Another lazy post: an article I wrote for post.
As I was nervously anticipating the commencement of my assignment, one common piece of advice was consistent amongst the other volunteers who had returned from Fiji. This advice was loud and clear: take a back seat, get to know your colleagues, take time to talk to them and don’t enter the workplace with all guns blazing. Be prepared to do “nothing” for the first 3 months. Being a person who possesses an inability to sit still, I knew I would find this incredibly challenging. So I readied myself to move slowly, reserve all judgements and decisions and welcome a slower pace with open arms – essentially doing “nothing”. However, doing “nothing” didn’t prepare me for my first day at school.
I was cruising for the first 2 hours. I sat myself at the back of one of the classrooms and observed. I said “nothing” and I did “nothing”. I think I was getting used to the idea that I really could handle this “nothing” concept. Little did I know that “nothing” doesn’t quite apply in the busy hive of activity at Hilton Special School.
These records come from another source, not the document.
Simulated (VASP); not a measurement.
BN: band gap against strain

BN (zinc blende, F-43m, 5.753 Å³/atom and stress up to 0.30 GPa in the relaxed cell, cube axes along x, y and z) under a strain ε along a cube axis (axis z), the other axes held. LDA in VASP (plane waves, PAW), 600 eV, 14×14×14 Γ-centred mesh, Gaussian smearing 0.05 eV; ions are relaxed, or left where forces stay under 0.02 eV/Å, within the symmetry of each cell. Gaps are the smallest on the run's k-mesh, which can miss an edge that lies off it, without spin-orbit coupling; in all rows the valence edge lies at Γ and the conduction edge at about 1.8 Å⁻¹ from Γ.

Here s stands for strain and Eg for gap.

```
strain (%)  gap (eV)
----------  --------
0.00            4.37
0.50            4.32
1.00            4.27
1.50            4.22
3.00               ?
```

Recess arrived and I noticed the teachers rushing for their daily serve of morning tea. The teachers cautiously stepped around me with mumbled “tulou, tulou”s and eagerly reached over for their lemon leaf tea with one hand while performing a balancing act with a generous pile of bara and fried taro in the other hand. One of the teachers pulled me into sit next to them and pointed furiously at her food and edged closer to me. Keen to try local snacks and attempting to be polite and interested, I asked “and what is this we’re eating? It smells lovely!”. As I was mid-sentence, the teacher turned away and ignored me completely! I leant over gently and enquired again: “Sorry, excuse me. Um…” She still had her back turned to me. I felt a light tap on my shoulder and turned to the friendly face of the assistant head teacher. “My dear, Teacher Leona cannot hear you, she is Deaf.” And with a sudden loud smack onto the tea room table which made me jump high enough to send me catapulting over the school’s fence and into Suva harbour, the assistant head teacher had successfully gained Teacher Leona’s attention and interpreted my question in Fiji Sign Language.
Before I could even find out the answer to my question, my counterpart, Linda, had approached and had a student and his mother behind him. “Yadra, Amanda. This is J – you can do something for him now?” I peered around Linda to get a better look at the student. Before me stood a large boy breathing heavily, clapping his hands and looking blankly into the distance. Having no knowledge about the child or without any briefing, I was ushered into a classroom and watched as the child’s mother pulled him onto a chair. Following in after us was Lauren, the Speech Pathologist who was also on assignment at Hilton Special School. “Ladies, you can tell us something we can do for J?”. With a bewildered look over at Lauren, both of us were now expected to do something to help this child. The idea of “nothing” was slowly fading. J’s mother and his teacher weren’t going to be satisfied with vague solutions to addressing her son’s needs, so Lauren and I did our best to offer only basic advice and stressed the importance of further assessment.
The bell for the completion of recess rang and after questioning J’s mother and performing basic assessments, I excused myself to return to another class to attempt to return to doing “nothing” at the back of the class. I was hoping to get used to the idea of doing “nothing”. It was comfortable and safe concept in a foreign country where I only had a patchy idea about its culture and customs. Once again, “nothing” was not to be as another teacher was beckoning me from the doorway of the classroom that I had nestled myself into.
“Kerekere, Amanda – I need some activities for my class, can you suggest some activities for me?” The Transition teacher had appeared at the classroom entrance and I was promptly ushered into the Transition class where the children with the highest support needs had their classes. From my first glance, this was a class for children who had major mobility and physical concerns. Half the class could not walk independently and most had issues with muscle control in their hands and a small proportion had global intellectual delays. From this moment, “nothing” was thrown out the window and over the fence into the banana-plant and ivy covered cliff that Hilton Special School sits on.
Since then, it has been non-stop assessments and activities with students, a constant barrage of writing wish-lists and recommendation reports to improve student’s mobility needs, a battle to maintain a hydrotherapy pool and keep inquisitive students from entering without my knowledge, juggling a large shipment of donated equipment and assisting students and teachers in their classroom environment.
I’ve grown so close to Hilton Special School and the children are endearing and call out my name in sing-song voices as I pass their classrooms at the school. I’m no longer lost in translation with Fiji Sign Language gradually de-mystifying itself through repetition and practice with the hearing impaired students. Most importantly, I’ve grown to know the school inside-out, including its overhead roof-cum-storage area space which is accessed somewhat precariously by a wobbly ladder. The mothers, aunties, teachers and students have become like an extended family. In Fiji, I’ve learnt that you drop everything for family and doing “nothing” would never be an option for my Hilton Special School family.